A Gmail glitch that took about 10 hours to fix and hit close to 50 percent of the webmail service's users has been fixed, ending one of the longest, most widespread Gmail disruptions in years.

Affected users endured email delivery delays and difficulties downloading attachments due to a still unexplained bug first acknowledged by Google at around 10:30 a.m. U.S. Eastern Time Monday. The company declared it patched at 10 p.m.

On its Google Apps Status site, the company pegged the start of the problem at close to 9 a.m. and its resolution at 6:30 p.m.

On Tuesday, Google offered more details about the cause of the problem and the steps it's taking to prevent it from happening again.

The cause was a "very rare" dual network failure, which brought down two separate, redundant network paths, according to a blog post from Sabrina Farmer, senior site reliability engineering manager for Gmail.
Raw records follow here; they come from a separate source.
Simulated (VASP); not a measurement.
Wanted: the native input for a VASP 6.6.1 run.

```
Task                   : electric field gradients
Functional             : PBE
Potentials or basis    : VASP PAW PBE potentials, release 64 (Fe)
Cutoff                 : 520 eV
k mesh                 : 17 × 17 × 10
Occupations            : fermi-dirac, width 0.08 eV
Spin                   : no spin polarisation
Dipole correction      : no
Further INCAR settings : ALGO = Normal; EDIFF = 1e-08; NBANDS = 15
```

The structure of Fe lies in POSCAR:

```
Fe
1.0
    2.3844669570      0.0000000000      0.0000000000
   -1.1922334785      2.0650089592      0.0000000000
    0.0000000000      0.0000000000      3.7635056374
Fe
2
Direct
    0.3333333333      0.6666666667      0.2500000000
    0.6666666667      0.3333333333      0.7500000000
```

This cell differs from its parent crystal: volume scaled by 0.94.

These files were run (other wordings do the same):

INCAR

"The two network failures were unrelated, but in combination they reduced Gmails capacity to deliver messages to users," she wrote.

Over the next few weeks, Google staffers will work on bulking up network and backup capacity for Gmail, as well as on making Gmail's message delivery more resilient in the event of a network crash, according to Farmer.

"Finally, were updating our internal practices so that we can more quickly and effectively respond to network issues," she wrote.